It was however not until 1894 that a formal women’s rights movement arose in Iceland, with the establishment of the Icelandic Women’s Association. The following year, this movement made another important stride through the founding of two women’s magazines: Framsókn (‘Progress’) at Seyðisfjörður and Kvennablaðið (‘the Women’s Magazine’) in Reykjavík. The same year that these two publications appeared, Reykjavík was visited by emissaries from the International Women’s Christian Temperance Union, or Hvítabandið (‘the White Ribbon’), as the Icelandic women’s temperance society later became known when it joined forces with the Temperance Union. The Icelandic organisation was the first ever on the island to build ties with an association overseas.
Nonetheless, the impact of foreign relations on the Icelandic women’s movement remained insubstantial until the early 20th century. Bríet Bjarnhéðinsdóttir was in the vanguard as the editor of Kvennablaðið, and in 1906 was invited to attend the congress of the International Woman Suffrage Alliance in Copenhagen. The president of the Alliance, Carrie Chapmann Catt, and the foremost speaker for Danish women’s rights organisations, Johanna Münter, strongly encouraged Bríet to work towards founding an Icelandic organisation which could act as a member of the international alliance. Bríet spearheaded the founding of the Icelandic Women’s Rights Association, with only one issue on its platform: to work for female political rights in harmony with the aims of overseas organisations. From this point on, the Icelandic women’s movement underwent significant developments. The demand for women’s suffrage grew boisterous, and the struggle turned political when a women’s list was set forth on a municipal level in Reykjavík in 1908. Bríet’s magazine, Kvennablaðið, became a voice fighting for women’s rights and liberation.

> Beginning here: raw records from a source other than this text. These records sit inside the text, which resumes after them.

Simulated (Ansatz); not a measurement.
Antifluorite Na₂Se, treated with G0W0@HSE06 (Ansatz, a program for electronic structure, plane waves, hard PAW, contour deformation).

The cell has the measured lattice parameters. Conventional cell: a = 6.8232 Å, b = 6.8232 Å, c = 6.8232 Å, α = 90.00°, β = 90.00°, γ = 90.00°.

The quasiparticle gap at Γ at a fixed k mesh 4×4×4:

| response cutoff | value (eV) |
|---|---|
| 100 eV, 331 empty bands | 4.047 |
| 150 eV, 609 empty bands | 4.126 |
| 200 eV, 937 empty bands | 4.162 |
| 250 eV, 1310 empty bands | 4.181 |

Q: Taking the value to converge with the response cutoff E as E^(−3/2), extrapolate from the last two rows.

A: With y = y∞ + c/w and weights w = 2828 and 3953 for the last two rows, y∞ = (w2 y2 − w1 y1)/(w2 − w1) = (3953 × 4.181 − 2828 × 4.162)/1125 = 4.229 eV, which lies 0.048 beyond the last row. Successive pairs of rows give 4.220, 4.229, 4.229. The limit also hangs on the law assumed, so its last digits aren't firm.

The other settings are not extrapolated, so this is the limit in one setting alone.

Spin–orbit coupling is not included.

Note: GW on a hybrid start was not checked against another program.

On the other hand, Icelandic women were not merely passive recipients in the international context. The 1882 law granting franchise to widows and other unmarried women in municipal elections caught a great deal of foreign attention and probably inspired the leaders of the women’s rights struggle to take note of Iceland. In this sphere, Icelanders were respected as a separate and independent nation even though the country was formally still subject to the Danish king. The symbols of various nations were held aloft in the international struggle to indicate the solidarity of women from different nations, and the Icelandic national women’s costume also played such a role.